Night one crossing from Bora Bora to Suwarrow

We had lot of projects to get ready for today passage. We’ve been gunk-holing and staying at marinas for the past 6 weeks and this is the first major crossing we’ve done since we were in the Tuamotus. Getting ready for a crossing means provisioning and finishing any little projects left outstanding. We topped off our water tanks, secured the outboard on it’s custom mount, lashed the dingy securely on the davits, tied off our anchor as our friend Mats the captain tough me, got extra lines out as vangs, put away all our awnings, deflated our SUP’s, adjust the toilets for large seas, inspected all the lines/sheets, locked the drawers and cabinets, stowed other gear, checked the weather one last time, and off we went.

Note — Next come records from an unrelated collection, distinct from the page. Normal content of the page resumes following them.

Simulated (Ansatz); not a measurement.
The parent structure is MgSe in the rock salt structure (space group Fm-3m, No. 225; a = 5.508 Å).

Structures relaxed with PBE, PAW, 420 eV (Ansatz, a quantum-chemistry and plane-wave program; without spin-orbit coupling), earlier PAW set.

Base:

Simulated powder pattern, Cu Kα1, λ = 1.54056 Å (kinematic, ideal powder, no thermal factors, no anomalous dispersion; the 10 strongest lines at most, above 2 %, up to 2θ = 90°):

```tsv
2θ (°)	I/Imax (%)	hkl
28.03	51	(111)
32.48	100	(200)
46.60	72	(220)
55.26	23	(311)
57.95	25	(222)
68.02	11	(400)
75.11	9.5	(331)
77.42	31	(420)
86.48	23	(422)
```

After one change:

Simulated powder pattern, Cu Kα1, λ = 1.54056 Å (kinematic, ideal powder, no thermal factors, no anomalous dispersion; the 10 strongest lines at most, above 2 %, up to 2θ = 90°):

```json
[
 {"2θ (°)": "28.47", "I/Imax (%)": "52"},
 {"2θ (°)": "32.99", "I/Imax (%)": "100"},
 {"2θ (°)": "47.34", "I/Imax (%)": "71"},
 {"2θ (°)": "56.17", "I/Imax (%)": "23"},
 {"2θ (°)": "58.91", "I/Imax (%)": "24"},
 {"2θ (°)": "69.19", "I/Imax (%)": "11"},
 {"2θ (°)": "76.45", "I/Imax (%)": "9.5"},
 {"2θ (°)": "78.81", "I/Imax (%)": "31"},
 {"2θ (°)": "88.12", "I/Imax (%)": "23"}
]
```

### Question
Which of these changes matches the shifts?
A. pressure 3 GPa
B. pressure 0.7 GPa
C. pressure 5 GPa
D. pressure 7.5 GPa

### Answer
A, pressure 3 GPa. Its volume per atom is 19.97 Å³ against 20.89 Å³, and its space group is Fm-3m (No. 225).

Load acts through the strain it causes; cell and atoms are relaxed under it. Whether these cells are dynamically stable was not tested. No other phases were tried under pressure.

I had a lovely sail from one side of the Bora Bora lagoon to the pass while the three crew were dealing with the provisions and cleaning up the kitchen from our uninvented visitors. We started wing on wing on our desired heading but quickly found it a bit too rolly so we gybed and sailed at about 150 port take so that we would go South of Maupiti instead of North. We had a couple of bites on the fishing line but they both got away. While I was taking a nap, we had a large strike and while sailing past Maupiti we had one of those fish that jumps a few times after taking the bait. We had to slow the boat down to nearly a stop to keep the reel from paying out all the line. Unfortunately, with almost no line left, the beast broke our line. That line took in the 300 lb Marlin without trouble so who knows how big the fish was but such is life. Sure am glad I bought another 1,000 yards of fishing line in Papeete.

Right now I’m on watch alone at 10:00 and everyone is in bed. I’ll get Jerri up in a couple of hours and will sleep until a bit before dawn.

p.s. went to bed and Jerri came to wake me up at midnight because of a small squall and after looking at the radar and seeing no change in wind, I told her to fly full sails through it. No problem. Now at 1:45AM she woke me up and I jumped out of bed to reef for a squall that was 10 times larger. Still no problem, but it woke Eddie up and we got a wet from the driving rain while reefing the sails. Nothing like a quick shower in the cockpit to wake you up for a shift change.

Just another day one of a several day crossing. If all goes well we’ll arrive to Suwarrow on Friday.